Last month, 3,641 homes sold, up nearly four percent year-over-year. But the month ended with only 2,024 active listings—a 58 percent decline year-over-year, according to the Denver Metro Association of Realtor’s Market Trends Report. Buyer demand is significantly outpacing the supply, says Andrew Abrams, chair of DMAR’s Market Trends Committee. “That’s why we’re seeing so many offers on every house,” he says.
Attached properties also became increasingly popular in February, with 1,242 properties selling, up 16 percent year-over-year. Single-family homes, on the other hand, saw a nearly two percent decline in sales from 2,443 last year to 2,399 last month. “When people wanted more space, there’s that sprawl to the suburbs. But now that the economy is starting to open up a little bit, I think that slow trickle of demand is coming back toward [the attached] market,” Abrams says.

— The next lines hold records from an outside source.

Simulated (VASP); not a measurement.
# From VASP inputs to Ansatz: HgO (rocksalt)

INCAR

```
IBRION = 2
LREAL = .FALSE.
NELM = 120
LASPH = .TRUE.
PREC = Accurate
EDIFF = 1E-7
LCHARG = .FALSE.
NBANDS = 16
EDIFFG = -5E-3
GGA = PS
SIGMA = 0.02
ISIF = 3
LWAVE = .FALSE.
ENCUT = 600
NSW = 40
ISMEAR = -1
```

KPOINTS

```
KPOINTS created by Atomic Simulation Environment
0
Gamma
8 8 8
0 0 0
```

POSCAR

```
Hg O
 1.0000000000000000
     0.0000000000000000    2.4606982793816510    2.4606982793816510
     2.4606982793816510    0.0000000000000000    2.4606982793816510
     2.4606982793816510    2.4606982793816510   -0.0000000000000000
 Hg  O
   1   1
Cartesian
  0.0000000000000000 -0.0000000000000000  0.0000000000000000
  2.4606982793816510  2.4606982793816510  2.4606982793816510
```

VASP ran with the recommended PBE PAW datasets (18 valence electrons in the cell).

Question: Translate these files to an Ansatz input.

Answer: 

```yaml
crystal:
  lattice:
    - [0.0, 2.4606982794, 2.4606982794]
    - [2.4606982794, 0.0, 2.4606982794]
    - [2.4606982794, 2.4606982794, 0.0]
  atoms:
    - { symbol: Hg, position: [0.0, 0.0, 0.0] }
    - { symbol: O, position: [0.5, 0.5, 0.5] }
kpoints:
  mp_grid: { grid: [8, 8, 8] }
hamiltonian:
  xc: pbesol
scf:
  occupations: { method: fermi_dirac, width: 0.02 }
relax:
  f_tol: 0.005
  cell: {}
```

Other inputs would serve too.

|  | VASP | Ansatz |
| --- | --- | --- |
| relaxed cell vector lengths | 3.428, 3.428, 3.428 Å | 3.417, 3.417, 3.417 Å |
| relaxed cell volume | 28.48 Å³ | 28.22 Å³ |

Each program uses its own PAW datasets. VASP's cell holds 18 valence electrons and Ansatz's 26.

Buyer demand is also causing prices to rise for both single-family and attached properties. February was another record-breaking month with single-family homes selling for an average of $632,581—up 23 percent year-over-year and exceeding the previous record of $626,159 set in January. And attached properties, such as condos and townhomes, sold for an average of $401,552, exceeding $400,000 for the first time. (The previous record for attached properties was set in January at $397,792.)
Homes are coming on the market, but they are selling fast. Last month, there were 4,507 new listings, up seven percent from January and down nearly 12 percent year-over-year. According to the report, homes are sitting on the market for an average of 23 days compared to 39 days in February 2020. “Homes are coming on and selling faster than you can sell chips at an edibles convention,” says Nicole Rueth, a DMAR Market Trends Committee member.
The average close-to-list price for all residential properties continues to be above asking, too. Abrams says in February he wrote two offers for $101,000 and $90,000 above asking price, yet still didn’t get either home. According to other realtors, this isn’t uncommon. “The name of the game is perseverance because it is very competitive,” Abrams says. “It’s very uncomfortable to continue to be pushed [to a higher price point] than you’re thinking. Everyone looks at the list prices as an anchor thought and that’s just not where a lot of these houses are actually landing.”
Most luxury homes priced over $1 million are also selling for higher than the list price, according to the report. More than 230 luxury homes sold in February, up 48 percent year-over-year. February also saw more new listings up nearly 25 percent from January. It’s still a seller’s market, but buyers can take more time to look at luxury homes. The average day on the market also declined from 71 days last year to 63 days, according to the report.
“There are plenty of houses being put on the market, but you’ve got to be very aggressive toward getting them,” Abrams says. “I think that makes people feel very uncomfortable. So just getting comfortable with being uncomfortable is part of the process.”